In email I just want reservations@butlimo.com not any other extra field.

Same way I want website.

Please suggest me what should I do  ?

Thanks,

D Son

 

 

Replied: 10/16/2013 5:42:38 PM
Basically, the both need to convert HTML text then parse out the correct value using Regex script, you also can choose 'Html' option in Misc tab without marking check "Use Html as input string" option in script editor.

F.Y.I:

Replied: 10/15/2013 5:57:52 PM
Please check the attached demo project.

You need to place the project file in default projects folder, then run this project in VWR program.

With the both of email & website, you need to use Content Transformation Regex script to extract.
Reachlocal.rip

Replied: 10/16/2013 12:22:25 PM
Hello,

Is there any other way to get input HTML string or transformation script in content transformation without selecting "Use HTML as input string" option ?

Any other way to do that with regex ? I am trying to understand functionality with regex.

Thanks

Replied: 10/16/2013 1:29:15 AM
Hello,

Thanks for your support. After checking your project, I have tried to create my project. I have created 4 elements to capture data.

1. Title
2. Phone
3. Email
4. Website

When I am executing file, I am getting Title and Phone but not getting email and website link.
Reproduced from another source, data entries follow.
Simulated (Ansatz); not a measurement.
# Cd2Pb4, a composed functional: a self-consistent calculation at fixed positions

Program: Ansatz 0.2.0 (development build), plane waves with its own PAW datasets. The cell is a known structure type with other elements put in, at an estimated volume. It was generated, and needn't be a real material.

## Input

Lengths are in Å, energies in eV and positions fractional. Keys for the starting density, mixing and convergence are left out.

Please check my project and let me suggest the changes required.

Thanks.

Regards,
Dhaval Soni

ReachlocalTRIAL-Dhaval.rip

Replied: 10/14/2013 5:24:15 PM
I'm unable to access the target url that you gave, it give me error page:
Error
The page you have attempted to visit is temporarily unavailable. Please try again in a couple of minutes.

Please contact our support team at 1-877-318-2180 or email secops@reachlocal.com if you are still unable to access the page after a second attempt. You will be asked to provide the Event ID and Session ID below. We apologise for the inconvenience. 

The Event ID is: 8502016439936728680.
The Session ID is: N/A.

maybe I need to first sign in the website?
Replied: 10/16/2013 12:25:28 PM
When I am selectng link, I get transformation script, but when I select text, it is blank.

pls suggest me.

Replied: 10/15/2013 11:43:58 AM
Ok,

You can open that url by:

1st: http://business.reachlocal.com/
2nd: Click on "Personal Services (Weddings, Cleaners, etc."
3rd: Click on 1st record or 3rd record which is "Best Universal Transportation, Inc.".
4th: on Detail page of "Best Universal Transportation, Inc.", you will see "Send Email" and "View Website" button.



Replied: 10/16/2013 5:46:29 AM
See the attached new project.

I've mark check "Use HTML as regex input" in Content Transformation script editor for the both of email & website, therefore, it will take the HTML text as the input value for getting correct output value.

For website element, I've also revised the Regex script.

If you still cannot get it, please you try to check for your log file in default log folder, then see what specific url couldn't find email & website but they 're existing in there, then you activate the "Navigating in Browser mode" button in toolbar in VWR editor, furthermore, you can make the change of Regex script to extract the values of email & website.
ReachlocalTRIAL-Dhaval.rip